Tuesday, December 17, 2013

A Requisite For Lu Lu

The following I wrote, oh, back in 2009 if I remember right.  I wrote it for my friend Lu Lu on her birthday.  Some of the pacing and descriptions I've changed only slightly just now.

Partly inspired by her actual physical appearance and partly by unrelated events from my life, the short is an attempt to describe a kind of feeling that comes with separating two lives through the breaking of relationship - specifically when, after one party tries to forget the other, what it can feel like when one small unconsidered thing can make all defenses break down completely, and memories, unwelcomed, come flooding back in.

The woman in this short is also named Lu Lu.  It is a work of fiction.



____________________________________




It’s like being reminded of thunder.
It’s like being reminded of trains at midnight out the bedroom window.
She can’t help but look around startled when she hears it.
It reminds her that much of certain things she remembers
That it makes her start, electric muscles flinch in sparks
And her voice timbre crack in mid sentence
When she hears the looming sound.

It was, after all, his favorite song.
He’d only listen to it now and again, with hopes that it would never wear out
So many other songs just wear out sometimes.
Like barestrand socks.

He didn’t want to try his luck, so he’d only listen to it sometimes.
When they would be together at a coffeeshop and it would come on the radio
He would stop talking, with his hot mug in his hands
And close his eyes.  
The ivory rim of the cup this close to his mouth.
The steam fingerprint fogging his glasses.
It was something that just happened sometimes.
And when the song was over
Conversation would begin again, and he’d say sorry, 
You were saying something special
I remember!  Don’t look at me like that, I was totally listening to you!
Or something close that.
It’d usually make her laugh. Under normal circumstances.

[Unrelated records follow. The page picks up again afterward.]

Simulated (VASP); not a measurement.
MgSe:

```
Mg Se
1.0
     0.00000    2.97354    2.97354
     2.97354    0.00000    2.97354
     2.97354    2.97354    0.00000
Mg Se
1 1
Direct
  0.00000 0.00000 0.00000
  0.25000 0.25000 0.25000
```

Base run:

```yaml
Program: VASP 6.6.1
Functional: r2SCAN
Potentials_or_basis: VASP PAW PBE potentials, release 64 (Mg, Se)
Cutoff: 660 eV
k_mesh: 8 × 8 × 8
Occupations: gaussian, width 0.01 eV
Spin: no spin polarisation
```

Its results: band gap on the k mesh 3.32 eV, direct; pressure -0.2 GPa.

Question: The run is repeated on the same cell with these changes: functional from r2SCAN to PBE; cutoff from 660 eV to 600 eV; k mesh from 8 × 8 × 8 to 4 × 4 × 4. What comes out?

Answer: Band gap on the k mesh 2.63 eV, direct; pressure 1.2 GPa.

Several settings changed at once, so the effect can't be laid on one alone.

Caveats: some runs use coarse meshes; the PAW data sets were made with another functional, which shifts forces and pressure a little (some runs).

The sound of heartache, when it comes, wells in great deep sighs
Shaky wondering sighs
That make her eyes close.


So she does what she can, avoid the places they used to go together
Get rid of the things that remind her of him
Change her phone number
Change her address
Change her hair color, her vocabulary.
The usual.
She hates that this happens so often to her, and that she believed
It wasn’t going to happen,
Again,

This time.

She’d done all that she could to remove the possibility of remembering him
But she couldn't control the playlists of coffeeshop courtyards
And rail station patios.
And it jars her friends when she covers her mouth
And clenches her eyes
And turns her face
And runs like swift lightning from the room, her skirt a billowing cloud.
The empty chair her leaping point.
She runs to somewhere less crowded with electrons 
Like a brilliant and bright beautiful blur.
And like lightning, people murmur with head winding shock through their surprise
At something so beautiful and cast leaden strong falling back to earth
The way she does in those times.

Like lightning.

Like thunder.
Like lilting piano.
Like chalk bright sky blue eyes.
Like the rumbling momentum of his train leaving town.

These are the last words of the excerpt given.